Mirror Familiar Patterns to Cut Learning Friction

Users regained confidence when Qwen transitioned chat to delivery-app-like interfaces: category navigation, item lists, product pages matching Meituan's layout. One user said, 'This looks familiar,' easing mechanics focus. But carousels for shop recommendations hid total options (e.g., showing one at a time without counts), leading users to assume limited choices and switch apps. Use grids, lists, or counts (e.g., '12 shops nearby') for larger sets; proven patterns like carousels suit small subsets only, preventing perceived scarcity.

Transparent Data Access Prevents Privacy Alarms

Users distrusted aggressive promotions (e.g., free milk tea) and freaked when Qwen auto-surfaced full Taobao-saved addresses post-authorization—before item selection—due to buried gray-text explanations. Perceptions of broad data leaks (e.g., shopping history) drove 2 participants to abandon for traditional apps. Mitigate with: (1) active acknowledgment on auth screens stating exact data accessed; (2) contextual explanations before display (e.g., 'Using ZIP for nearby shops'); (3) minimal data reveal (ZIP during browse, full address at checkout only). This matches minimal-needed principle, rebuilding trust.

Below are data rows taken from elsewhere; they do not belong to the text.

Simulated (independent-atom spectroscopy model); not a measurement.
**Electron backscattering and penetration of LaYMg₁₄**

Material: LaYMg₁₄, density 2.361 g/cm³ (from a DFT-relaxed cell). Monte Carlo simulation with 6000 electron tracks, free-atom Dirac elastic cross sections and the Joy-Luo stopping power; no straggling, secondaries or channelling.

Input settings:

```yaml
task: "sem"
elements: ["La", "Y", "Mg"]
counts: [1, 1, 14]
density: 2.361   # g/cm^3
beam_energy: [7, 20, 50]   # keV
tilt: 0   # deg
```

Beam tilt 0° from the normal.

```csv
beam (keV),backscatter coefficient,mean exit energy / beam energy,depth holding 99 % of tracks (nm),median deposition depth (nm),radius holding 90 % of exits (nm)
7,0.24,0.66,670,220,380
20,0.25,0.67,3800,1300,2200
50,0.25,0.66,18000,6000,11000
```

Full Transparency Preserves Autonomy and Decisions

Qwen let users edit mid-flow, review orders, and pay via AliPay authentication, retaining control. But hidden fees jumped milk tea from ¥1.6 to ¥10.2 (adding delivery/packaging, unmet ¥16 minimum), misleading users to compare elsewhere. Flight options lacked baggage info, forcing app switches despite narrowed choices. Always surface decision-critical details (fees, thresholds, allowances) upfront—efficiency without info erodes trust; informed control fosters repeat use.